Ethics is a prominent concept in organizational management. In simple terms, it entails a system of moral principles or standards of right and wrong that prescribes how organizations conduct themselves. In that regard, it is deducible that ethical framework has a critical bearing on organizational decision making and, to that extent, defines effective leadership. As explained by Jensen (2013), ethical decision-making cultivates the trust needed to motivate followers towards accomplishing the set goals and objectives. This paper shall examine the importance of ethical framework in organizational management through the case analysis of Enron, a Huston-based energy company that was brought down thanks to certain unethical organizational decision making.
Enron Company made organizational decisions that fall short of what could be said to be ethical. It committed accounting fraud by falsifying the company’s revenues ostensibly to mislead investors, improperly constructed compensation structures that favoured unprofitable behaviour and, created complex financial dependencies that required progressively bigger risks in a constant push to raise stock prices (William, 2002). These improprieties, in effect, translated to bad decisions that saw the juggernaut in the energy sector file for bankruptcy before its eventual death. In other words, the decisions, as expressed there-above, were cumulatively a function of the improper decision-making process of the leadership. In business, a decision-making process entails certain steps taken to determine the best option or course of action that tends towards meeting the organizational needs.

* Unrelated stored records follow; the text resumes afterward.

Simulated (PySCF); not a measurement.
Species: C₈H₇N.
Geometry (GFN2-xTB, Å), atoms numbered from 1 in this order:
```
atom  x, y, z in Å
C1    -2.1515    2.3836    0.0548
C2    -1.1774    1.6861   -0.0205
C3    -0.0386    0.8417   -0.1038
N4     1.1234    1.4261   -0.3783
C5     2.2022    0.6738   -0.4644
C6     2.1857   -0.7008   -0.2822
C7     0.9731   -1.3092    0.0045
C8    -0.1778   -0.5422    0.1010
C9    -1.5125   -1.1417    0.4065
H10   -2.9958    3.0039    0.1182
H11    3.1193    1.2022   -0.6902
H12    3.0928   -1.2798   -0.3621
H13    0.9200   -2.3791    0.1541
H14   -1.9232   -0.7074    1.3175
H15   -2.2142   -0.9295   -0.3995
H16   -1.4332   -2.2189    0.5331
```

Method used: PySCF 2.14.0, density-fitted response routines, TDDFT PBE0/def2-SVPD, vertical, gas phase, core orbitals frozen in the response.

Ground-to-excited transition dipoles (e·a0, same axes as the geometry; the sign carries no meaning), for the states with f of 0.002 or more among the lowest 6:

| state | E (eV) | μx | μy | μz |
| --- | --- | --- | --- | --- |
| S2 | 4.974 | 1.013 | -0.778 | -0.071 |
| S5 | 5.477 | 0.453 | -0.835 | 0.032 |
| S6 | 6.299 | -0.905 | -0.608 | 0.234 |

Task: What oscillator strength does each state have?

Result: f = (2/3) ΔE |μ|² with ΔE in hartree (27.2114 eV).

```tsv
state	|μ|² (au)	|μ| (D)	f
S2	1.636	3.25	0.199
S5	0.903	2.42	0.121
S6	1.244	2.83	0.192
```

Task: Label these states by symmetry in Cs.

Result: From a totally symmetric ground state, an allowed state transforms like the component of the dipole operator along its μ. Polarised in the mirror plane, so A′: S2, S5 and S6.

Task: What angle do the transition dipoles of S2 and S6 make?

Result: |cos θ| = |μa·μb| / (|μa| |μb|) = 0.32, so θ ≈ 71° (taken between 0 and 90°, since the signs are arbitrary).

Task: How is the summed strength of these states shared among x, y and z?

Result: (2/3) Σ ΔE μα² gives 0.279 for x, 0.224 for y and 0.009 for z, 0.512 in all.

These steps, as provided by Jensen (2013), include defining an issue at hand, identifying the solution and alternatives, assessing the solutions and alternatives, considering and implementing the decisions, and evaluating or, more comprehensively, looking back over everything in the decision-making process. The unethical organization decision-making at Enron shall be accentuated in this paper through its accounting practices through which it acquired negative popularity. Fundamentally, the skewed accounting tactics enabled the company to book more revenue than they actually earned through certain ways. First, as given by William (2002), the accounting practises entailed mark-to-market accounting that allowed the total value of a deal expressively, conveniently overlooking the desired spacing. Secondly, the complicated special purpose entity (SPE) deal enabled Enron to secure loans while hiding or misrepresenting such on the balance sheet.